Maybe it’s because he spends his working hours bent over, head between his legs and looking behind him that Brian Jennings so fully appreciates where he has been and where he finds himself this week.
Jennings, you see, is the San Francisco 49ers long snapper and looking back on his life has given him perspective on just what it means to be in the Pro Bowl.
“I would say that it is evidence that miracles do happen,” Jennings said.
Not just that someone who once viewed long snapping with disdain could embrace and self-master the position, making a remarkable 12-year NFL career out of it. But that a mixed-up kid who once faced 33 felony charges and spent time in a juvenile facility and a year under court-mandated house arrest, could become an inspiration.

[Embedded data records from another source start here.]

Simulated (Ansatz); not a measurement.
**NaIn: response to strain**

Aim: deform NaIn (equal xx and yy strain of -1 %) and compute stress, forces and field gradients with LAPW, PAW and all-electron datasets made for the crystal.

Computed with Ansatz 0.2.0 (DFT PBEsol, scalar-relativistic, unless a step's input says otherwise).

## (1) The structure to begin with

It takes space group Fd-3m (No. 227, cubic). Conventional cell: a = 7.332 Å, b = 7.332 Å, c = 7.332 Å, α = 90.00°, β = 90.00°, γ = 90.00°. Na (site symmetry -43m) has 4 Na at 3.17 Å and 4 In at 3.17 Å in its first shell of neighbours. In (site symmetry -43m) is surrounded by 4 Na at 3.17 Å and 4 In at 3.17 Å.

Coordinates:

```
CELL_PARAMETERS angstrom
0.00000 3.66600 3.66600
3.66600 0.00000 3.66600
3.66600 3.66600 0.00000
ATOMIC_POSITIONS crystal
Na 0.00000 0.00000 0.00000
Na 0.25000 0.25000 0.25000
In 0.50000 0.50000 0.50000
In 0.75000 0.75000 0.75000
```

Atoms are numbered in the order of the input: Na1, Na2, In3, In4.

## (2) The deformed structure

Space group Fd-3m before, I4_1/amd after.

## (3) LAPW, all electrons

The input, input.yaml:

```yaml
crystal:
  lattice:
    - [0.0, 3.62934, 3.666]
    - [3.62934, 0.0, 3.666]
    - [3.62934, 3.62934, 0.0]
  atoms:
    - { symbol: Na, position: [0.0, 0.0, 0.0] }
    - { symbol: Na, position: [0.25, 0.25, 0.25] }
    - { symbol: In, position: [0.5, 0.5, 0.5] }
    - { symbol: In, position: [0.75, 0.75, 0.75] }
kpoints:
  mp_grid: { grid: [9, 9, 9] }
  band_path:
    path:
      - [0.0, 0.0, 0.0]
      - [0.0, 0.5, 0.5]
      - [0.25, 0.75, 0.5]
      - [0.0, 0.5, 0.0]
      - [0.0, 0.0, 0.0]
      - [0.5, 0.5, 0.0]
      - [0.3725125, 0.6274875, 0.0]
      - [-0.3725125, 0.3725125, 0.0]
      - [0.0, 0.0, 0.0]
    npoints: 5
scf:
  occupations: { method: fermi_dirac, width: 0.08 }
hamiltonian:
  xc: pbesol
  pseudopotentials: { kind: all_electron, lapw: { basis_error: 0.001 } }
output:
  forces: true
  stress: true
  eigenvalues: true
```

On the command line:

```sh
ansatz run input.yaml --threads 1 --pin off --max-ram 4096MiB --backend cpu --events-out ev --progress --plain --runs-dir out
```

Indeed, for all the precision with which he can propel a football 15 yards in 41⁄2 rotations with bull’s-eye accuracy and six-tenths of a second speed under pressure for placekicks and punts, getting to the top of his profession has been anything but a snap for Jennings.
There was a time in high school, for example, “when I was just a 17-year-old punk, a juvenile delinquent,” Jennings said. A period when he seemed more apt to end up with the drug dealers and car trunk gun merchants that surrounded him in Mesa, Ariz., than a vital cog in the unit that set NFL single-season records for field goals (44) and net punting average (44.14 yards) in 2011.
Before he ever gripped a football with right hand on the laces, left hand as a guide and middle finger on its seam, Jennings first steadied his own life and found an outlet in football. At the time, his senior year of high school, Jennings recalls, “I didn’t know what a snapper was. I didn’t know what a linebacker did.”
But football gave him a way to channel his energies and a vehicle to move his life forward. Eventually he ended up as a tight end and the taste of accomplishment drove him to Arizona State as a walk-on.
For him, providence came in the form of a knee injury and, one day, picking up a football on the sideline and snapping it to a group of teammates. “I was just joking around with it and they said, ‘Hey, you’re pretty good at that,’ ” Jennings recalled. “And, I was offended. Then, a couple of weeks later I was playing catch with a roommate and he said the same thing. He asked me if I’d been a long snapper in high school. I told him, ‘No, absolutely not. I was a football player in high school.’
“But, the more I thought about it, I started to think, ‘Hey, this might help get me on the plane (and travel squad). This might get me on the field. This might even get me scholarship.’ ”
In time his dedication to the task — “I couldn’t sleep at night if I didn’t practice snapping that day” — and ability would open eyes and get him all three plus, as an unimagined bonus, a contract with the 49ers as a seventh-round draft pick.
So reliable has Jennings become that 49ers punter Andy Lee says, “I don’t think he’s ever snapped a punt (to me) that was uncatchable. I never have to worry about where it is going because I know where it will be.”
These days he shares lessons learned — in life and in snapping a football — through his online camp and website (jennings141.com), a way of looking forward as well as back.